Linux Archive

Linux Archive (http://www.linux-archive.org/)
-   Gentoo Development (http://www.linux-archive.org/gentoo-development/)
-   -   GLEP61 - Manifest2 compression (http://www.linux-archive.org/gentoo-development/317861-glep61-manifest2-compression.html)

"Robin H. Johnson" 01-31-2010 09:04 AM

GLEP61 - Manifest2 compression
 
Changes:
- This GLEP can stand independently of GLEP58.
- Add XZ to compression types list.
- Move cutoff to 32KiB. Provide size example w/ 32KiB+gzip.
- Split specification into generation and validation.

--
Robin Hugh Johnson
Gentoo Linux: Developer, Trustee & Infrastructure Lead
E-Mail : robbat2@gentoo.org
GnuPG FP : 11AC BA4F 4778 E3F6 E4ED F38E B27B 944E 3488 4E85
GLEP: 61
Title: Manifest2 compression
Version: $Revision: 1.6 $
Last-Modified: $Date: 2010/01/31 09:55:43 $
Author: Robin Hugh Johnson <robbat2@gentoo.org>
Status: Draft
Type: Standards Track
Content-Type: text/x-rst
Requires: 44
Created: July 2008
Updated: October 2008, January 2010
Updates: 44
Post-History: December 2009, January 2010

Abstract
========
Deals with compression of large Manifest2 files.

Motivation
==========
With the introduction of MetaManifest, and full-tree Manifest coverage,
we are faced with the possibility of having very large Manifests.

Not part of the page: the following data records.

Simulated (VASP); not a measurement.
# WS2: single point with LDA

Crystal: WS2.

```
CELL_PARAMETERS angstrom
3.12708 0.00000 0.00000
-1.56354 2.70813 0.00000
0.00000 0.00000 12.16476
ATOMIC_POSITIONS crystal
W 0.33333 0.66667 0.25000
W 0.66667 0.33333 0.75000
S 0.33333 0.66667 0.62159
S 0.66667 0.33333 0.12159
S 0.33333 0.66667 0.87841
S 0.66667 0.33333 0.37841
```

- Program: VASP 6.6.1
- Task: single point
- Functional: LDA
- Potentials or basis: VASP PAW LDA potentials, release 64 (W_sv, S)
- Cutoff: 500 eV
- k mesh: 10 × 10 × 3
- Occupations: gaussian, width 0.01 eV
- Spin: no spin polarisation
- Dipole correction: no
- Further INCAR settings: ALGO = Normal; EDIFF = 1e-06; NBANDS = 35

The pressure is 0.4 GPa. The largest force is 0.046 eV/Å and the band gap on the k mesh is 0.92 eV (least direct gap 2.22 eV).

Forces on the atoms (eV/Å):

Preliminary experiments with MetaManifest, show that with just the
existing per-package Manifests, the full MetaManifest (top-level only,
no first-level sub directories), for a tree including metadata/, exceeds
8MiB in size. Applying common compression can achieve a 50-60% reduction
in this size.

Additionally, some of the larger already-existing Manifests in the tree
can also be reduced.

This GLEP is not mandatory for the tree-signing specification, but
instead helps to cut down the size impact of large Manifest2 files, some
of which are already present in the tree. As such, it is also able to
stand on it's own.

Specification
=============
Creation of compressed Manifests:
---------------------------------
32KiB is suggested as a arbitrary cut-off point to start generating
compressed Manifest2 files.

The compression must only applied during the creation of a tree intended
for end users. No Manifests stored in a VCS should be compressed in the
VCS. For the main gentoo-portage tree, this means that the compressed
Manifests should be generated using the CVS to Rsync process.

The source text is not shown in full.